Apple Inc. (NASDAQ: AAPL) is about to get an opportunity to do something useful with the reported $250 billion in cash the company has piled up in overseas banks. The recently approved tax legislation includes a one-time tax holiday to repatriate cash held by U.S.-based firms in foreign countries with payment of a 10% tax, less than half the new 21% tax rate on corporate earnings.
So let’s say Apple brings it all back home. After taxes that leaves the company with a warchest of $225 billion. Now shareholders will want a (good-sized) chunk of that. When Carl Icahn took a run at Apple a few years ago seeking a $50 billion buyback, Apple had about $160 billion in cash.
If Apple decides to repatriate the cash (and why wouldn’t it), what could they use it for besides returning cash to shareholders? The company could pour more money into making a Watch that people wanted to buy or it could up its spending on autonomous driving technology or it could buy a company that would complement its business. Netflix Inc. (NASDAQ: NFLX), for example.
The big plus for Apple is that buying Netflix keeps Amazon.com Inc. (NASDAQ: AMZN) from making its own offer. Not only does Netflix offer a content play, the streaming video company is also a global distribution play. Owning content rights is a good business — just ask The Walt Disney Co. (NYSE: DIS) — but without getting that content in front of millions of eyeballs, it has limited value.
That’s one reason why Disney is trying to buy a big slice of Fox’s media assets — to keep them out of the hands of the giant technology firms. Analysts at media research firm Midia recently noted:
The accelerating revenue growth and valuations of the tech majors and the streaming giants have left media companies trailing in their wake. The Disney / Fox deal was two of the world’s biggest media companies realising that consolidation was the only way to even get on the same lap as the tech majors. They needed to do so because those tech majors are all either already or about to become content companies too, using their vast financial fire power to outbid traditional media companies for content.
The ability to distribute content widely cannot be overemphasized. Apple may have the credit card numbers of millions of iPhone users, but that did not do the company much good with its Apple Music product. Netflix comes with a global distribution network with more than 90 million subscribers that Apple probably couldn’t duplicate on its own.

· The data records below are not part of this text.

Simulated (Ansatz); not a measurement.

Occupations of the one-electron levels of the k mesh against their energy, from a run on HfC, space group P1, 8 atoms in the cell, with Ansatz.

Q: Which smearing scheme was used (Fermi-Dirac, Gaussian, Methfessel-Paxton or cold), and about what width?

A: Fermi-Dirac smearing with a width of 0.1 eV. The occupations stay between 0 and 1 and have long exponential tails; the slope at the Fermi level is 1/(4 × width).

How much would it cost Apple to buy Netflix? Analysts at Citi cited at Business Insider reckoned that Apple could do it with about $70 or $75 billion of its cash hoard. Netflix’s market cap as of Friday was about $83.1 billion. Apple could relatively easily issue new stock to boost the premium to Netflix shareholders to, say, 50%.
Will it happen? That really depends on how badly Apple wants to beat Amazon.